Although Terence Hawkins' The Rage of Achilles is an excellent book, there's really not that much to say about it from a critical standpoint: it's essentially a faithful retelling of the ancient Homer poem The Iliad, only using the kind of graphic modern language you might hear on an HBO series, and also assuming that what Homer called "the gods talking" was likely half-delusional inner-voice wish fulfillment from these constantly drunken, injured, sick, superstitious people. As such, then, I found it great, a volume that really makes the story of the Trojan War come alive in this surprisingly contemporary way (although make no mistake, it's actually set in the ancient times of the original); but to critique the plot or characters is to critique The Iliad itself, and we already have thousands of years of opinions and analysis on that subject. An adaptation that purists are sure to find silly and troubling, but others just the thing they wished they'd had when having to take all those tests in high school on the subject, although I don't have a lot to say about the book itself, it still comes strongly recommended.

Out of 10: 8.9 ( )
1 vote jasonpettus | Dec 14, 2011 |
I saw this on LT and had such hopes for it.
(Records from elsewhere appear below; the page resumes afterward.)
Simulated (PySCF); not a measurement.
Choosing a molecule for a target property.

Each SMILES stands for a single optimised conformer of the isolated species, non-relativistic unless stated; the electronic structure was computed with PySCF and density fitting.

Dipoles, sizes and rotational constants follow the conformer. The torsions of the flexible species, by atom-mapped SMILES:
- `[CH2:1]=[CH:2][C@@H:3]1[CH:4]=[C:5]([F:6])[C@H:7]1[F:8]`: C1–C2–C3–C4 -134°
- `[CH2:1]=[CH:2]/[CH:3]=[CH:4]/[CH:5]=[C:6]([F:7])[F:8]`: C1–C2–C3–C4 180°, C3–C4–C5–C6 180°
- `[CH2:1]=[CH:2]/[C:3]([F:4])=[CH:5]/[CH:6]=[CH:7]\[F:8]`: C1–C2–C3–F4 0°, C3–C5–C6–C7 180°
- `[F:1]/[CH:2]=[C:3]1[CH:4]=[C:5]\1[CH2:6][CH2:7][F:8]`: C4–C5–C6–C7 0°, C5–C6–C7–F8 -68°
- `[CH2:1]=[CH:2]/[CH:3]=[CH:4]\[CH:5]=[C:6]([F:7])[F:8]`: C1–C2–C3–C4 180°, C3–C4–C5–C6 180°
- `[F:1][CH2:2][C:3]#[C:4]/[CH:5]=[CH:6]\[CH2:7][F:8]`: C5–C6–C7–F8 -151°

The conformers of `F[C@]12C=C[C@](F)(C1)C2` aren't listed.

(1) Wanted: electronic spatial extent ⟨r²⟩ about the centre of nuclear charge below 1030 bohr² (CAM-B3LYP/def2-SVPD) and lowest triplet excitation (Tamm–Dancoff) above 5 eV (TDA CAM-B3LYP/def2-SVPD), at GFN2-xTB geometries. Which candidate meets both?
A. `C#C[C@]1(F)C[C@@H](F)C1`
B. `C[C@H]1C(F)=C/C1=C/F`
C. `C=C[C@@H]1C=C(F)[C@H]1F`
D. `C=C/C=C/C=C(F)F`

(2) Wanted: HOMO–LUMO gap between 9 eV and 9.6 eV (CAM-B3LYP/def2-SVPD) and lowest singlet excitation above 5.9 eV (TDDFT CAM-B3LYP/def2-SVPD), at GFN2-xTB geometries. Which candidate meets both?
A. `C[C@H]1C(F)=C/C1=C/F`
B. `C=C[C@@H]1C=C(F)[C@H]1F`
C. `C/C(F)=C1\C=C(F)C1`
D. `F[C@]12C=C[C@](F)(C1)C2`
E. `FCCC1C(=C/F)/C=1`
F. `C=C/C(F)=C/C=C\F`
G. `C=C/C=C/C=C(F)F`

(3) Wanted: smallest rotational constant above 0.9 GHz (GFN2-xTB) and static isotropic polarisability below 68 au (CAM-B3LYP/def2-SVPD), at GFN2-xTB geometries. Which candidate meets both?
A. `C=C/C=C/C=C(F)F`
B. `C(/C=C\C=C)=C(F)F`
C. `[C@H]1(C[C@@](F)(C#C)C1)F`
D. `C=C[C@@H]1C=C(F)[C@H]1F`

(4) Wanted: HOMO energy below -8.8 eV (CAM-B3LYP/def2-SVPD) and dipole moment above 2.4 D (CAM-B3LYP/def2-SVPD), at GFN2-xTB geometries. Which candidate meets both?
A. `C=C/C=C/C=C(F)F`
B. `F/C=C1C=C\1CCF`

Unfortunately, it is little more than a comic book caricature of how a TV-trained mind thinks the Battle of Troy was 'Really' fought. Yes, it was much more gritty and raw than most literary works present it, but there is a difference between injecting some reality and turning it into MTV history ala the Tudors or the movie Troy, albeit with more sex and violence.

But even those failures have some decent characters, this book has almost none. Everyone is pretty vile. Like a choir of egomaniacs trying to out do each other. The idea writ large that the people in the past were not very smart because they weren't as advanced as we are.

Besides robbing the reader of a decent story, it pops you out of the flow. They didn't just appear on the beach to fight (of course in this book they did), but in reality these characters had a life and relationships before Troy, something that would convince them to go to war together. That subtlety is entirely absent. Yes, there were factions within the Achaeans, but within each faction they are all slagging away at each other too. As though they couldn't get enough fighting with the Trojans.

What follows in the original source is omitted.